Ashland — You can feel it when you walk into the auditorium of the Paramount Arts Center, Rhonda Ballengee said.
“Come to feel the magic,” said the chairwoman of the 25th anniversary Festival of Trees and Trains. “You feel it in your heart and soul.”
It has been a quarter of a century since the Paramount Women’s Association first put on the festival and it continues to draw visitors who make it a staple of their Christmas season.
“It starts the holiday,” said Carolyn Cooper of Milton.
“We come every year. We like to see how other people decorate their trees,” said her friend, Ann Blake, of Huntington.
They were among the spectators, some regulars and some first-timers, who came to the Paramount for the opening day of the festival, which continues through Nov. 29.
They come to see the theater’s already ornate auditorium made more so by a holiday forest that ranges from countrified quaintness to rococo splendor. And for the past five years they’ve come to see an ever-expanding display of large-scale electric trains running through a model landscape.
An important fundraiser for the Paramount, the festival helps the theater and its youth education programs.

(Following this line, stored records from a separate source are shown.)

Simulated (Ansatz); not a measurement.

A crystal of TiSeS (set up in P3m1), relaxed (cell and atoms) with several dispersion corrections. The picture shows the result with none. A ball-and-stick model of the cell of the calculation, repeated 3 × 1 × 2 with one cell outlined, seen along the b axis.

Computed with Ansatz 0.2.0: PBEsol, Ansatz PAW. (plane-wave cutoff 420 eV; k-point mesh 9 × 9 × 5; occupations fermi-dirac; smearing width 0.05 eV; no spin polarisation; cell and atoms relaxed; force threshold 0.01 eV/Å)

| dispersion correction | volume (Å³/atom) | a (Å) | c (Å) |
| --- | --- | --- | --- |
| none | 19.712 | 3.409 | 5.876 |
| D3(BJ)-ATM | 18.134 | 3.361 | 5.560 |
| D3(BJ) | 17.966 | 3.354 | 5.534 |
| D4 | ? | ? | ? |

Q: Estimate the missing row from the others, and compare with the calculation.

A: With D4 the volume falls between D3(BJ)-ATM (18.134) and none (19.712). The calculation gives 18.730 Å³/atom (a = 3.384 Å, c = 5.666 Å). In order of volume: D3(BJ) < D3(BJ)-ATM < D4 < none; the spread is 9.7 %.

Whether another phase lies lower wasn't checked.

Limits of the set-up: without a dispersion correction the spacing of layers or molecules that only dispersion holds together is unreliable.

The ornate, one-of-a-kind trees, many of them by professional decorators, are eagerly snapped up at auction each year. About half already have been sold, having met a minimum bid at the premiere, Ballengee said. The rest will remain available for bids for the duration of the festival.
In observance of the anniversary, the women’s association has a display in the Marquee Room. Videos, posters and scrapbooks of memorabilia trace the history of the association and its ongoing mission to make the Paramount a showplace for the arts.
The display includes framed posters from each of the 25 years of the festival.
Hours of the festival are 10 a.m. to 9 p.m. daily, noon to 9 p.m. Sunday, 4 p.m. to 10 p.m. Thanksgiving Day, and noon to 6 p.m.
Nov. 29.
Admission is $6 for adults, $4 for children 12 and under and adults 55 and older. Children 3 and under get in free.